Saturday, December 30, 2006

Whole Family Baptism – Part 4: My Introduction to Paedobaptism

My introduction to evangelicals baptizing their children came at College Church in Wheaton. We began attending this non-denominational church when I was in high school. Since the biblical teaching is so difficult to figure out, the church allows its members freedom of conscience in this area. My only disappointment with the way this works at College Church is the lack of any solid teaching on the subject.

My first theological introduction to paedobaptism came while attending First Presbyterian in Columbia, South Carolina. Here I was taught the oft-observed connection between circumcision in the Old Testament and Baptism in the New. I could see the similarities, but my Baptist theology was not easily overthrown.
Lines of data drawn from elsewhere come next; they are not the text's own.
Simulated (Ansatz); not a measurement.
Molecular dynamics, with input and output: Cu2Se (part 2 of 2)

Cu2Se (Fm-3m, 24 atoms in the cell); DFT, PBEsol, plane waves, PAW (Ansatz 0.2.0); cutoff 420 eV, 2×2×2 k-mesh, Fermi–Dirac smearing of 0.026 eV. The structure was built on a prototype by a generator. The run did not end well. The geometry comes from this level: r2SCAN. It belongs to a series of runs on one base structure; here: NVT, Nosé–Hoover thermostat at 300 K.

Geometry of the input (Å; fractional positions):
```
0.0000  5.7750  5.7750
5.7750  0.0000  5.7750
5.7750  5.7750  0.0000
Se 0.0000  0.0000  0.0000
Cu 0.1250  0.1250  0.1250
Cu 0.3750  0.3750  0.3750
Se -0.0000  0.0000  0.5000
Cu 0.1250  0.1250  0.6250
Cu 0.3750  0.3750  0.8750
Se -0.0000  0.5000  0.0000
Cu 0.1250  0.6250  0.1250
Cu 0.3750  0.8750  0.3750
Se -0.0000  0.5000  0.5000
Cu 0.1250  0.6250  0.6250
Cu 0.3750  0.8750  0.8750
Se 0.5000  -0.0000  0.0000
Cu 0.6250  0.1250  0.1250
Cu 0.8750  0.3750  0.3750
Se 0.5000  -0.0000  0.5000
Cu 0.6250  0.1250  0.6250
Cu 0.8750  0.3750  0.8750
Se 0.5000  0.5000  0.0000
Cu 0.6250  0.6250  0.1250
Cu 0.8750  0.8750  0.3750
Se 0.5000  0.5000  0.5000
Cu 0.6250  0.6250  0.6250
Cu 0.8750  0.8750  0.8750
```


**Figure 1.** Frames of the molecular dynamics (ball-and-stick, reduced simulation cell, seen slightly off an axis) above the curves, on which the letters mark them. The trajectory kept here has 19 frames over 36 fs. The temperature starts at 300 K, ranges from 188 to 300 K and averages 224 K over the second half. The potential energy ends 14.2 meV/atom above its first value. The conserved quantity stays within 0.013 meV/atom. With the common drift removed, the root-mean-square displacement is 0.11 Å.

Over the years, I continued to study the issues on and off. When Leslie and I found out we were expecting our first child, I decided to apply myself in this area. I figured I had nine months to get it straight. Well, it’s not that easy: it took me another ten years!

Here are some of the basic types of arguments that can be found:

1) Just as infants were circumcised, so too should infants be baptized

a. The basic underlying premise at work here is the continuity found between the promises made to Abraham and the promises fulfilled in Jesus. Since Abraham circumcised his children, we should baptize our children.
b. Both signs symbolize one’s inclusion among the people of God.
c. Both signs represent a deeper heart transformation.
d. Not all who are circumcised will actually have the heart transformed, and not all who are baptized will have the corresponding heart transformation.

2) Whole households were baptized at once in the New Testament, surely infants were in those families (Acts 16:15, 33; 18:8; 1 Cor. 1:16)

a. This is a kind of inferential argument from silence. The text does not explicitly say infants were a part of these families, but paedobaptists find it strange to suppose that children wouldn’t have been involved.
b. Long articles have been written on both sides arguing that the Greek word for household either does or does not require infants, or at least young children, to be implied by its use.
c. One interesting factoid: four of the twelve baptisms explicitly mentioned in the New Testament are household baptisms (33%). Obviously this does not take into account the massive number of baptisms that occurred in Acts 2:41, but the ratio could have been similar.

3) The lack of any specific instruction concerning children requires a paedobaptistic view.

a. This one is interesting because it turns one of the main objections of Baptist on its head. Baptists generally argue that since Scripture does not explicitly command or even mention the baptism of infants, therefore we ought not baptize infants.
b. The paedobaptist argues that with the overwhelming familial/covenantal structure of the Old Testament, we would need to be explicitly told not to baptize our children if there was going to be a radical change in the way the New Covenant works.
c. The thought here goes something like this: when Gentiles were going to be included without being circumcised, a great argument arose. Gentiles had never been allowed among the people of God before, at least not without being circumcised first. Therefore the apostles gathered in Jerusalem to pronounce a judgment in the case. Likewise, if children were no longer going to be included as they had always been, there would have been a similar controversy. Since we have no record of such a controversy, there must not have been one. Therefore we should baptize our children.
d. A similar argument from silence goes like this. There is no record in the NT of any baptism of a believer who was too young to be baptized when his parents were.